Parallels between Tight-binding wavefunctions and Bloch states

Question

I was reading Robert Knox's Theory of Excitons and I came across a certain statement that I have trouble reconciling, both mathematically and conceptually. The context concerns the electronic structure description by a Hamiltonian that includes terms akin to the Kohn-Sham equation. I'm familiar with this but then the author discusses the approximations to the wavefunction itself - apart from the well-known Hartree-Fock solutions. The two approximations are:

a) A tight-binding-esque wavefunction wherein one writes it down as an atomic function $ \psi_{lr} $ where l is a set of atomic quantum numbers and R is one of the lattice sites where $ \psi_{lr} $ is centered

b) A bloch state $ \psi_{nk} $ where n is a band index and k runs over the entire Brillouin zone

I am familiar with both models - With the tight-binding model, you have localized orbitals whereas with the bloch state, it is distributed uniformly over the crystal. The author then says that

In a crystal consisting of atoms in closed shells, the ground state is identical in the two schemes. This holds in the formal sense: if from a set of localized states, one constructs Bloch states, $$ \psi_{lk} = N^{-1/2} \sum_{R}e^{ik.R} \psi_{lR}(r) $$

The author goes on to say that the determinantal functions (basically a many-particle wavefunction written as a Hartree product) of the two are identical:

$ \psi_{lk_{1}\alpha}(r_1)\psi_{lk_{1}\beta}(r_2)..\psi_{lk_{N}\beta}(r_2N) $

$ \psi_{lR_{1}\alpha}(r_1)\psi_{lR_{1}\beta}(r_2)..\psi_{lR_{N}\beta}(r_2N) $

Here $\alpha$ and $\beta$ (I assume) run over spins -1/2 and +1/2, and the system has 2N valence electrons.

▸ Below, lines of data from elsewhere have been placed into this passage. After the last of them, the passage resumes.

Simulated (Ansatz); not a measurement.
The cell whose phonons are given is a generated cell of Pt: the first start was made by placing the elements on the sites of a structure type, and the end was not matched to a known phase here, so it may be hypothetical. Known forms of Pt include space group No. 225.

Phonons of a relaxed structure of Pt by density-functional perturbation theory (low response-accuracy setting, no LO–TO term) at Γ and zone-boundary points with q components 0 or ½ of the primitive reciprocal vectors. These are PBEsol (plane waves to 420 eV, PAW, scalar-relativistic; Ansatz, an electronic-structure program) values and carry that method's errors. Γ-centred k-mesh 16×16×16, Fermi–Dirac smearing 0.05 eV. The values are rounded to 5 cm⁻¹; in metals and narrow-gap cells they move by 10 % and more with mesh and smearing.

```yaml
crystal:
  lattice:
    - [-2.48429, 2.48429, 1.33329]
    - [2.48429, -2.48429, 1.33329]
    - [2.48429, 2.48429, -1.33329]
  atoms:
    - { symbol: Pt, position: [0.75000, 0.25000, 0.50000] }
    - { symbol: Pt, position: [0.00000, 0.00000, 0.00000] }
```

The justification , directly quoted from the author is: Once these two equations are written as determinants, and noting the elements form matrices related by simple multiplication by a unitary matrix ($U_{pq} = N^{-1/2}e^{ik_{p}.R_{q}}$) whose determinant is unity.

I have trouble understanding how both these schemes are the same in this context and would be grateful if anyone could break it down for me.

Answer 1

Bloch functions are the eigenstates of an electron in a spatially periodic potential, such as that of a crystal lattice: $$ \psi(\mathbf{r}) = e^{i\mathbf{k}\mathbf{r}}u(\mathbf{r}). $$ That the eigenstates in a crystal have the form of the Bloch states can be shown by quite general symmetry arguments. However, thsi leaves undefined the periodic part of the Bloch states - $u(\mathbf{r})$. There exist approximate methods for calculating these function, one of which is the tight-binding approximation.

In the tight-binding approximation one starts with localized orbitals (or Wannier states), which are coupled via hopping. Solving the tight-binding Hamiltonian results in the Bloch states, expressed in terms of these orbitals and the hopping matrix elements.

Wannier states are a special choice of localized orbitals which are orthogonal among themselves (for different atoms), that is the tight-binding hopping matrix elements are zero. Thus, Wannier states are just linear combinations of Bloch states and vice versa (however, Wannier states are not eigenstates of the Hamiltonian).

The many-particle states are the Slater determinants of one-particle states, which can be written in either basis. Knox's choice is thus to use for developing exciton tehory a basis, which is not the eigenbasis of non-interacting Hamiltonian (i.e., without Coulomb interaction).